And that’s the point.
We pick up books like The Shtarker and hope for connection. Much like some of us go to shul once a year.
The voices of yesterday, the hope for salvation, reside in finding and knowing
one’s roots. Perhaps Big Jack Zelig,
really said it, the words transliterated by his letter-writing family
member. But I doubt it. His Yiddish was probably pretty fluent,
though perhaps his relative’s was not.
The expression quoted would be a big mix-up, but to attribute to Zelig
the use of what is, at best, a strange construction (b’acharayim)
without examination of the questions raised means the author hasn’t much
clue. Don’t get me wrong, this isn’t a
language text book. It’s a true-crime
work that has larger aspirations. The
goal is missed by a very wide shot.
Big Jack Zelig was a fascinating character. But The Shtarker manages to hide that
fact. Buried under endless re-countings
of crimes, deracinated history about the
struggles of Jewish immigrants to the New York ghettoes (which I daresay bears
no repetition for 98% of the Jewish readers of Keefe’s book), and the needless,
constant intoning of the proper names of all participants, a complicated story
becomes obscured by the author’s unwillingness to simplify, to identify and
pursue the dramatic and emotional core of her tale. Me, obsessively interested in New York City history, a boytshik from
Tennessee who decided at age ten that he was moving to New York ASAP to bathe
himself in being urban Jewish, had to force myself to finish this book.

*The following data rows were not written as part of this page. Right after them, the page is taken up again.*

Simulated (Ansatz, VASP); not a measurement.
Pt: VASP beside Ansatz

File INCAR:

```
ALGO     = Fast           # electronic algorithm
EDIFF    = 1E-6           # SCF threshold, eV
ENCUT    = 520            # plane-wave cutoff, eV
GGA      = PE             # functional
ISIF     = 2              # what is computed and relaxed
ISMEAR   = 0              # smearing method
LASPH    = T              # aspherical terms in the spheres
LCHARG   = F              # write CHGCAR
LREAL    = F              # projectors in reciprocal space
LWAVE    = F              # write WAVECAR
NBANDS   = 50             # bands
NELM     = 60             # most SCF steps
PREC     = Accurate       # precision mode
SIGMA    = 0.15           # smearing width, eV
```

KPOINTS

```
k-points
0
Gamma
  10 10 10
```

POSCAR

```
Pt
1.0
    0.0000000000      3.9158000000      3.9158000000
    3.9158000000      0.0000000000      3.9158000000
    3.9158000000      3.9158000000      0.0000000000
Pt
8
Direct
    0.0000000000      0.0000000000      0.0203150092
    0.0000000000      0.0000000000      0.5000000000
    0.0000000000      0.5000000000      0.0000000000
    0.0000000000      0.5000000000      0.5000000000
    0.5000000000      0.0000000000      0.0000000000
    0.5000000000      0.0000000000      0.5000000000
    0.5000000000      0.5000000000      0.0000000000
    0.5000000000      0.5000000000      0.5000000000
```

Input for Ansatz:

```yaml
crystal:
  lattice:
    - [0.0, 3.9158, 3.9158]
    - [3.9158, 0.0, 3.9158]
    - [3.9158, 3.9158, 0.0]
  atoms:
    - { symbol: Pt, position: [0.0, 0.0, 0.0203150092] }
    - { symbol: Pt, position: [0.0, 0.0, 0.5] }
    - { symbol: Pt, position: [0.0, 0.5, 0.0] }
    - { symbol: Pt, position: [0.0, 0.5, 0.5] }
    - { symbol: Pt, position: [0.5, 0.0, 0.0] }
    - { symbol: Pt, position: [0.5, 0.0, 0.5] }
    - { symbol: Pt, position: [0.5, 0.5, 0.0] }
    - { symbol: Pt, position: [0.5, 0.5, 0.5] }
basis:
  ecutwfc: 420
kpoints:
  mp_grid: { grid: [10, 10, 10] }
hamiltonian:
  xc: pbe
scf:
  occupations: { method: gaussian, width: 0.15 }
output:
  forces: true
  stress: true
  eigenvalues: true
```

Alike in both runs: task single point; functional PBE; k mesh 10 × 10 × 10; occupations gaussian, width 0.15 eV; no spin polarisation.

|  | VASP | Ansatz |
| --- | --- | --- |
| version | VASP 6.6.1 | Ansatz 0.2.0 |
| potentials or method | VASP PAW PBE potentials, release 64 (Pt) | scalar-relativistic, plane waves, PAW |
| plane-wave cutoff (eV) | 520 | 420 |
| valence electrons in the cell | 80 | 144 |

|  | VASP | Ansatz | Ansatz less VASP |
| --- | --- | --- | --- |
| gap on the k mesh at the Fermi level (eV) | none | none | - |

Don’t get me wrong, it isn’t all bad.
Profiles of DA Whitman, Herbert Bayard Swope, legal eagle Max Steuer of
Triangle Shirtwaist Fire fame, and Lt. Charles Becker himself are succinct and
well-drawn. But Zelig, Keefe’s main
character, and many of the other oft-named names, remain curiously
two-dimensional. Surely more personal
information from original sources could have been found. The pictures are great, the characters probably
larger than life. We won’t know until
more work is done.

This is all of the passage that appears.